First, it was the city’s Third Party Transfer Program (TPT), now residents are claiming that another city affordable housing program is reducing black homeownership at alarming rates.  

At Bedford-Stuyvesant’s Restoration Plaza, 1368 Fulton Street, dozens of local residents and community leaders last night attended New York City Comptroller Scott Stringer’s community Town Hall to demand help in fighting against the city’s recent seizure of six properties under yet another Department of Housing Preservation and Development’s (HPD) program that residents allege plays a large role in the loss of black homeownership across Central Brooklyn.

NYC Comptroller Scott Stringer. Photo Susan Watts/NYC Comptroller’s office.

The Affordable Neighborhood Cooperative Program (ANCP) acts somewhat like HPD’s Third Party Transfer program, which KCP has been following closely, with some similarities and differences.

While the TPT program has taken fully paid off black-owned properties worth millions of dollars with no compensation, ANCP  affects tenants that manage city-owned buildings under the city’s Tenant Interim Lease (TIL) Program, which was established in the 1970s and 80s, when the city was rife with slumlords and abandoned buildings. TIL is under HPD and has tenants pay rent to the Tenant Association. The funds are then used for building maintenance, and many tenants thought they had an understanding with the city that they would control management and any capital improvements.

But like the TPT program, HPD earlier this year transferred ownership of six Central Brooklyn TIL properties they currently own to the non-profit Restoring Communities Housing Development Corporation (RCHDC), an affiliate of Neighborhood Restore, for a $1 each. 

According to a legal ad in the New York Daily News dated Jan. 23, 2019, HPD moved forward with the sale of properties located at 32 Putnam Avenue, 34 Putnam Avenue, 550 DeKalb Avenue, 55 Carlton Avenue, 374-76 Prospect Place and 1216 Pacific Street.

And like the TPT program, Neighborhood Restore then turned over the buildings to a non-profit developer – in this case, Bedford-Stuyvesant-based Bridge Street Development Corporation – who in turn moved out existing tenants while they redevelop the properties only to move them back in and offer to sell them their units back as co-ops for $2,500.

A local resident asking NYC Comptroller Scott Stringer a question about HPD at the Bed-Stuy community town hall. Photo Susan Watts/NYC Comptroller’s office.

Bridge Street get financed through the city with taxpayer dollars at zero or low-percent interest. The non-profit gets a 10 percent development fee of the total amount financed.

But tenants at 374-46 Prospect Place allege that they were already on the path toward homeownership, and in 2000 the Tenant Association signed a contract with HPD, selling the tenants the building for $1, with the expectation that every resident would eventually own their own unit.

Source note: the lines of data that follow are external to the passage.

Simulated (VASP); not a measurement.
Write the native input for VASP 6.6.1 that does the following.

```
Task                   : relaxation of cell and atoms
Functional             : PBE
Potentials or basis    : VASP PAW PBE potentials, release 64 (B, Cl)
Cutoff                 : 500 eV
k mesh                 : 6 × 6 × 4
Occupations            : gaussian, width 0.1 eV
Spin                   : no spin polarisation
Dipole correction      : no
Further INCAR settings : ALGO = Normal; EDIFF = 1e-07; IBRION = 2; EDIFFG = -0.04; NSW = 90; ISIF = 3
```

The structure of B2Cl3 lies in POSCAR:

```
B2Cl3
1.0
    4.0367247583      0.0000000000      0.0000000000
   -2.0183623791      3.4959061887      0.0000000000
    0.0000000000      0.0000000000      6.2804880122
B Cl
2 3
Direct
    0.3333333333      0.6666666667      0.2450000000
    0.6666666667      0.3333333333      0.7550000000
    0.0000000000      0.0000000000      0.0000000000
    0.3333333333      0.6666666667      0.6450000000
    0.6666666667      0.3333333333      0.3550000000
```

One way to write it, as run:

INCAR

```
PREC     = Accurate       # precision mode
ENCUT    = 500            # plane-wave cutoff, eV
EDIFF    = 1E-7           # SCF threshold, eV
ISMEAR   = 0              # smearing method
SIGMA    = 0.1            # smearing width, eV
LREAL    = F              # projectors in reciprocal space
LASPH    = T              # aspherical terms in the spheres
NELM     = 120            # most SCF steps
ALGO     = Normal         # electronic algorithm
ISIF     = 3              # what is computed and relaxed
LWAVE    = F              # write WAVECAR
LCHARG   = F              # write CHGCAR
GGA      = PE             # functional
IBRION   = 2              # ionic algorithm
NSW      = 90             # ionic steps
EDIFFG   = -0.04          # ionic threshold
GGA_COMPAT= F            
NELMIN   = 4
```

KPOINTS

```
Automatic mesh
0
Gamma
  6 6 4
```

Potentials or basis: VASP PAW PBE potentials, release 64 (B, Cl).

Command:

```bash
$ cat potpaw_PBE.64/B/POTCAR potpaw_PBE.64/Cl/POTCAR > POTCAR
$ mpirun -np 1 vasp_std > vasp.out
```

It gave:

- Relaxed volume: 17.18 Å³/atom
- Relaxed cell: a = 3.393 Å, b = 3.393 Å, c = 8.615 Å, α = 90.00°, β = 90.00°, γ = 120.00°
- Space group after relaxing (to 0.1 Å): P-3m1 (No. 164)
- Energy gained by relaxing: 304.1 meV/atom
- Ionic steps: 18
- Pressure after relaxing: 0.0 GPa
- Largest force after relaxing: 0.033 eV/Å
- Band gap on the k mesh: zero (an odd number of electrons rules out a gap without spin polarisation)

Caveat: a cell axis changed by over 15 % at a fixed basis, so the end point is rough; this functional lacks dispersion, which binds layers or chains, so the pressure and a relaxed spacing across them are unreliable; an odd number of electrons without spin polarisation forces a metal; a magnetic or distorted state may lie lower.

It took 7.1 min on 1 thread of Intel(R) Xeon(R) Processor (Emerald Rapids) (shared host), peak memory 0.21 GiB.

Under the contract: HPD was suppose to help the tenants manage the building with the assistance of an HPD-TIL Building Coordinator for five years; newly renovate the building at the end of the five year period; and allow tenants to move back into their units after the renovation project as cooperative shareholders buying back their units for $250.

The tenants say the city never held up their end of the bargain and instead seized their building under  ANCP, completely robbing them of their opportunity to own property.

Longtime Prospect Place resident Celeste Morris, wants increased transparency at the agency she claims is working hand in hand with the Department of Buildings (DOB) and Finance (DOF) to decrease black homeownership.

“HPD is an agency that needs to be audited. Hopefully, the office of the Comptroller will be able to do that. The TIL program was something that was offered to tenants in many buildings, several of them are HDFCs, where people are now being told they can’t own their units anymore. These are one of the really great programs for affordable housing. Hopefully, you will be able to do some kind of audit, so we can get some of this under control as to HPD’s taking of the land and wealth from out people,” said Morris.

Tammy Meadows, a resident of 374-76 Prospect Place, said that the seizure of their building is just another way to allow gentrification to continue sweeping across Central Brooklyn.

“Why would we just give up our rights to the building under the TIL Program when we put up all the sweat equity into the building. Now you come to tell us that because there is a building across the street with condos that we don’t fit there anymore,” said Meadows.

NYC Comptroller Scott Stringer taking community questions about HPD’s TPT program. Photo Susan Watts/NYC Comptroller’s office.

Meadows also went on to note that previous buildings seized under ANCP haven’t been very successful at fulfilling their promise. She cites the fact, that at her building for over 11 years there have been temporary relocation tenants that were never moved back into their former buildings.

“They were promised to go back to their building after renovation. They have never gone back to their building. And now they are asking us to pack up and leave. They said that once we leave were no longer a TIL organization and we’re not HDFC, were in limbo. Why would we trust to do that for two years and give up our rights to the building? HPD is a monster for gentrification. They have steamrolled through the neighborhoods and are partnering with these developers that we know nothing about,” added Meadows.

Meadows says that the plan is for them to move out for two years while the building at Prospect Place is renovated but she has reservations about leaving her longtime neighborhood and home after so many broken promises.

Stringer is hoping to be able to help stop some of the loss in homeownership across black communities going forward, committing himself to finding a solution to the problem.

“We don’t want to see people who have built up our city being thrown out of their homes. It’s disheartening to hear people tonight who are obviously here because they want action by HPD. We need a way to solve this issue because the answer is not taking people’s home,” said Stringer.

“Let me pledge to you tonight that we will work with you on this, we have been also looking at these programs, HDFCs and TIL. We have tried to hold them accountable and not take it out on tenants but I promise to engage you and work together on this issue,” added Stringer.